Jackie here. It’s a musing-type morning: Indianapolis has taken a sour plunge into less-than-30-degree weather (after reaching 75 on Wednesday—two days ago), and I’m still propped up in my bed with my laptop. In my house, my laptop is probably better known as Jackie’s Morning Coffee, the thing I need to drag myself from the pleasant bonds of sleep, so Laptop and I are often together even before I get up to go to the bathroom each morning.
So I am musing because musing seems appropriate for a warm sit in bed on a moody Friday morning. And I am thinking about truth windows.
I first heard about truth windows from my husband, who read about them here, on the ever-interesting BLDGBLOG. What are they? Simply, a truth window is a false window cut into a wall that reveals what is behind the wall—what the building is made of. I love the little irony in that it’s a false window that allows for the truth to be revealed. I’m also fascinated by the way bringing something—in this case, the innards of our walls—into the light is a way for us to understand more of the essential being of that thing and, even more, this previously sight-unseen thing makes me think of more sight-unseens. As I stare at the straw stuffing revealed by the window in the original post, I think of the builders that placed this stuffing inside the walls of the house. I think of the day on which that wall was raised.
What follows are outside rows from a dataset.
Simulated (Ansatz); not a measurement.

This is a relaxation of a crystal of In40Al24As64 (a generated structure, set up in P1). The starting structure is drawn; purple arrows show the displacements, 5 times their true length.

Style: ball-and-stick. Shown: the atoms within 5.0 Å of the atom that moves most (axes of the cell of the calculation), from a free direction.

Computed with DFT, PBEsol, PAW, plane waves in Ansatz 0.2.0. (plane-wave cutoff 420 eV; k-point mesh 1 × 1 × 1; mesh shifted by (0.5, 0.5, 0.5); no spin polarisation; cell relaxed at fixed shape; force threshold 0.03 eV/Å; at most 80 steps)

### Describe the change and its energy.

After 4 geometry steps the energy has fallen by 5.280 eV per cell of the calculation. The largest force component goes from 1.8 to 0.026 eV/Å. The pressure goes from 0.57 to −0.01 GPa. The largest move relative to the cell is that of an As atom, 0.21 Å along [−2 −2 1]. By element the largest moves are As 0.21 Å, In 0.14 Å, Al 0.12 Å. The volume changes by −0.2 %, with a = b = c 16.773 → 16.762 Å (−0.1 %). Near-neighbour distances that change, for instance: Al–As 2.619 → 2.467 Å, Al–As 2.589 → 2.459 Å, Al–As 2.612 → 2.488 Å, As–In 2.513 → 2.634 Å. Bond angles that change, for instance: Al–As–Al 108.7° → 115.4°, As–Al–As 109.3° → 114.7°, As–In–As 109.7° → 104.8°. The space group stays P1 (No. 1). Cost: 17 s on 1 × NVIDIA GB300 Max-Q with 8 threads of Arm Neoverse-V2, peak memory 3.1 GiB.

One would think that revealing the inside of a wall would simply answer a question (what’s in there?), but I am finding it forces my mind to raise more and more and more questions.
When I was younger (and dumber), I stated the following:
“Why would you ever buy an old thing when you could have a new thing for the same price?”
My mother recently reminded me that I once said this, and I responded that I hadn’t forgotten, that I had laughed at myself over the utter ridiculousness of that statement with how I now shop, decorate, think about the physical world I surround myself with.
I love old things, and maybe I love them even more when I think about how they can be truth windows to other times, places, people, as well as windows revealing me, their collector and assembler. Perhaps that is why we labor so long over the decoration of our homes, because we know what it can ultimately say about who we are. Perhaps we are justified in doing so.